In order to preserve freshwater, the Foundation has decided to raise the awareness of Water Footprint and its associated tools. A "Water Footprint” is the total volume of freshwater used by an individual or community or used by a business. But only around 10% of water consumption is from domestic use. The biggest water footprints are hidden in the products we consumer everyday. For example, it takes 16,000 litres of water to make 1kg beef and 1,000 litres of water to make 1 litre of milk.
The global population has dramatically increased, compared with 200 years ago. There are now nearly 7 billion people on the planet
Global consumption of water-intensive products like meat is rising and there is increasing competition for water from industry, urbanisation and biofuel crops. Currently, it is estimated that over 70% of global fresh-water withdrawals are used for agriculture and the provision of food
Following current trends, humanity will need 40% more fresh water over the next twenty years
- Unlike fossil fuels, water has no substitutes or alternatives
Water stress - water resources that are no longer sufficient for the global population’s needs.
- At the same time the total amount of available freshwater supply is decreasing because of climate change, which has caused receding glaciers, reduced stream and river flow, and shrinking lakes. Many aquifers have been over-pumped and are not recharging quickly. Much of the remaining freshwater supply has also become polluted, salted, unsuitable or otherwise unavailable for drinking, industry and agriculture.

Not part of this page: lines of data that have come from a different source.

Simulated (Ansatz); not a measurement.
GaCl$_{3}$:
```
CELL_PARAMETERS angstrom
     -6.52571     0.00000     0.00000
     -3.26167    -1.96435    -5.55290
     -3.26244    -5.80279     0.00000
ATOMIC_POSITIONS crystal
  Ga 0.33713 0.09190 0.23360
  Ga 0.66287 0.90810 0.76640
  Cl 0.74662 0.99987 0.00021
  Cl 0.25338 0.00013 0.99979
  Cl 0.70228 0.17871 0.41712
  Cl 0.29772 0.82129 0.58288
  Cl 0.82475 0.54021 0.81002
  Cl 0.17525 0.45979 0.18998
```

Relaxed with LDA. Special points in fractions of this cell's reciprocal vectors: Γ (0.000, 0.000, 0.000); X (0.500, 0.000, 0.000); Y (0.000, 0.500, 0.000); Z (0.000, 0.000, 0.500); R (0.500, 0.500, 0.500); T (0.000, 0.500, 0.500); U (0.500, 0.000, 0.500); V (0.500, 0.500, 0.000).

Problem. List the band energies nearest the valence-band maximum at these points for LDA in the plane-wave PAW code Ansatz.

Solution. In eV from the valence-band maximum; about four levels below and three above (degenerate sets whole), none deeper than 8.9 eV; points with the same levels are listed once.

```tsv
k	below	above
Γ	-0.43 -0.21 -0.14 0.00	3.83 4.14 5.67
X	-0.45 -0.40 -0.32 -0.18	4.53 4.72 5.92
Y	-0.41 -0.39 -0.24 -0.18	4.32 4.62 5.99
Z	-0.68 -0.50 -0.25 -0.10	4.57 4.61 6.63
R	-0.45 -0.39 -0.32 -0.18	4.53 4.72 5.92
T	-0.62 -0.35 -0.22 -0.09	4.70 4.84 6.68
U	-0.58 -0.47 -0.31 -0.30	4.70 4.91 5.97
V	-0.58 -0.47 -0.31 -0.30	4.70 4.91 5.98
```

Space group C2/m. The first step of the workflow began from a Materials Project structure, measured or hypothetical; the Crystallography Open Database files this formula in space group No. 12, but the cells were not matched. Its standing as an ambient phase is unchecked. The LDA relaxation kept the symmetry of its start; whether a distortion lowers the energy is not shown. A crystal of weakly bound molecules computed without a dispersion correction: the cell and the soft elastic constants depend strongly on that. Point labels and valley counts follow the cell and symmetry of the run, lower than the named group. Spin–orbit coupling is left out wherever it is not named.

A potential global water crisis
Economic development combined with population growth means that we are consuming more water today than ever before. Global population growth is set to rise from 6.7 billion today to over 9 billion in 2050. This expansion in population will place a higher demand on resources available, particularly for agriculture and the provision of food. The UN World Water Development Report estimated that over 70% of global fresh-water withdrawals are used for this purpose.
A further complication is that freshwater is not distributed evenly across the globe – the Food and Agriculture Organisation of the United Nations (FAO) reports that nine countries account for 60% of global freshwater - while within countries there are often significant variations in regional rainfall levels.
More than one-sixth of the world’s population live in glacier or snowmelt-fed river basins and will be affected by the seasonal shift in stream flow, an increase in the ratio of winter to annual flows, and possibly the reduction in low flows caused by decreased glacier extent or snow water storage. At the same time, sea-level rises attributable to climate change will extend areas of salinisation of groundwater and estuaries, resulting in a decrease in freshwater availability for people and ecosystems in coastal areas.
Water stress already creates devastating consequences for the approximately 1.1 billion people worldwide that do not have access to clean drinking water. As reported by The Water Project, in developing countries, about 80% of illnesses are linked to poor water and sanitation conditions. NGOs have argued for some time that there will be mass migration away from areas of severe water scarcity, across Africa and Asia.
Understanding the Water Footprint
The phrase “carbon footprint” has entered common parlance in European markets, even among non-green audiences. However, for most people and even many businesses, the concept of ‘water footprint’ is still unheard of.
As explained by Arjen Hoekstra in The Environmentalist, the water footprint of a business is measured in two parts: the company’s operations and its supply chain. The first measurement looks at the direct freshwater use - the amount of freshwater used within the business itself and as part of its day-to-day operations. The supply chain water footprint refers to the indirect freshwater use - the water used by suppliers to produce all the goods and services that form the input of the business.
Generally, a water footprint carries three components: blue, green and grey. The blue water footprint is the volume of freshwater evaporated from the global blue water resources (surface and ground water). The green water footprint is the volume of water evaporated from the global green water resources (rainwater stored in the soil). The grey water footprint is the volume of polluted water associated with the production of goods and services.